“And there is no Evil anywhere in the Light of this creative Breath: but only, everywhere, a redeeming from Evil, a winning towards Good.”
CHAPTER XV
THE MOUNTAIN LOVERS
The Sin-Eater
It was soon evident that the noise and confused magnetism of the great City weighed disastrously on William Sharp. At the New Year, 1895, he wrote to a friend:
“London I do not like, though I feel its magnetic charm, or sorcery. I suffer here. The gloom, the streets, the obtrusion and intrusion of people, all conspire against thought, dream, true living. It is a vast reservoir of all the evils of civilised life with a climate which makes me inclined to believe that Dante came here instead of to Hades.”

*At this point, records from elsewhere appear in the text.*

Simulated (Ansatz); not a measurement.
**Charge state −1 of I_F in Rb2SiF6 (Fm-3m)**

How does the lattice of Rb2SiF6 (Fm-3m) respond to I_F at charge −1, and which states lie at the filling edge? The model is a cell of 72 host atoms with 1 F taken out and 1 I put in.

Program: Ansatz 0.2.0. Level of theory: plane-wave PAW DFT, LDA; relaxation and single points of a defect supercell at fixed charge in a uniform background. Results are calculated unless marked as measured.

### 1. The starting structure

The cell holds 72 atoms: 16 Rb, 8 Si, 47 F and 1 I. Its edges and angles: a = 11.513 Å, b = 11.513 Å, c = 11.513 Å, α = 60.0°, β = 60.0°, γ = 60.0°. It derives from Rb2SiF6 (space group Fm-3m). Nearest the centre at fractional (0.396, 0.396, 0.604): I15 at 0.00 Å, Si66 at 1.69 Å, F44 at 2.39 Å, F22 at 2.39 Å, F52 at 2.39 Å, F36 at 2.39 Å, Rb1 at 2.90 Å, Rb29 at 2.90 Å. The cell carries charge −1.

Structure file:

The strain of the two kinds of work he was attempting to do, the immediate pressure of the imaginative work became unbearable, “the call of the sea,” imperative.
As he has related in “Earth, Fire and Water”: “It was all important for me not to leave in January, and in one way I was not ill-pleased for it was a wild winter. But one night I awoke hearing a rushing sound in the street, the sound of water. I would have thought no more of it had I not recognised the troubled sound of the tide, and the sucking and lapsing of the flow in muddy hollows. I rose and looked out. It was moonlight, and there was no water. When after sleepless hours I rose in the grey morning I heard the splash of waves, I could not write or read and at last I could not rest. On the afternoon of that day the waves dashed up against the house.”